If you're intending to pipeline your logic, then that's a different issue, because you then need to determine what the intermediate steps should be. Even then, the logic to actually describe those steps can be as verbose as you like - it doesn't cost anything.
I don't understand this "pipelining". What does exactly mean?
Suppose you have a complex logical function that you want to execute; for example, say you have 100 bits you want to XOR together.
One way to do it is to build logic that can do it all in one go. You might quite reasonably build ten 10-input XOR gates, then join all their outputs to the inputs of an 11th gate. The output of that 11th gate is the final output you wanted, but it's taken two gates' worth of propagation delay to get there. Since the maximum clock speed of any domain is limited by the slowest device connected to it, your system clock can't have a period any shorter than 2x your gate delay.
But: suppose you latch the outputs of the first gates into a set of D-types, then feed the outputs of those D-types into the inputs of the second gate. The final output comes from that second gate, and is valid after two clocks.
It still takes just as long (probably longer, in fact) to get the final output, but now your master clock can run twice as fast. The 100-input (first) stage can process a new block of data at the same time as the 10-input (second) stage is processing the intermediate results from the previous clock. This splitting up of logic into blocks, with memory bits used to store intermediate results, is pipelining.
With pipelining, although the latency through the system may be longer than without it, the throughput can be greatly increased.

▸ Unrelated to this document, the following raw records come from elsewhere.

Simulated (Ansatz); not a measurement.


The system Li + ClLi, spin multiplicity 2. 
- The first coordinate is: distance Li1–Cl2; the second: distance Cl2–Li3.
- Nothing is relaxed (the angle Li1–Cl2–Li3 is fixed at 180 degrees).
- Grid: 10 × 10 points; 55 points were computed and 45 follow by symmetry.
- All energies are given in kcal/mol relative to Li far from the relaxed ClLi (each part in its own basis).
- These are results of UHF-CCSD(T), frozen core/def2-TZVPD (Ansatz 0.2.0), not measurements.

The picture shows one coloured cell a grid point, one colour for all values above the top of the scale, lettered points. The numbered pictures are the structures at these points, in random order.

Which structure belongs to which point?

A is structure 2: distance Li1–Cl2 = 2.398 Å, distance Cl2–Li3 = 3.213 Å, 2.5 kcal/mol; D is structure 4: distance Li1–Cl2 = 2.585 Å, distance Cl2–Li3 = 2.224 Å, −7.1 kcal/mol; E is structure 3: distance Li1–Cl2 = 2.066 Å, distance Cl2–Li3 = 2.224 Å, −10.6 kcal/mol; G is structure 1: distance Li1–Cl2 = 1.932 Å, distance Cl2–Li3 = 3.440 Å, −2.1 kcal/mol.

In a simple CPU, the pipeline may consist of steps like: fetch instruction from SRAM, decode instruction into flags which control things like the ALU or stack, execute the instruction, and store results back to RAM. While each instruction is being executed, the next one is being fetched, and the results of the previous one are being written.
The trick in this case is to try and work out what useful intermediate results to produce from the original instruction word. That's something the synthesizer can't do because it's a behavioural change (ie. make the logic
do thing A vs thing B), rather than just finding an efficient way to state a defined mapping between inputs and outputs.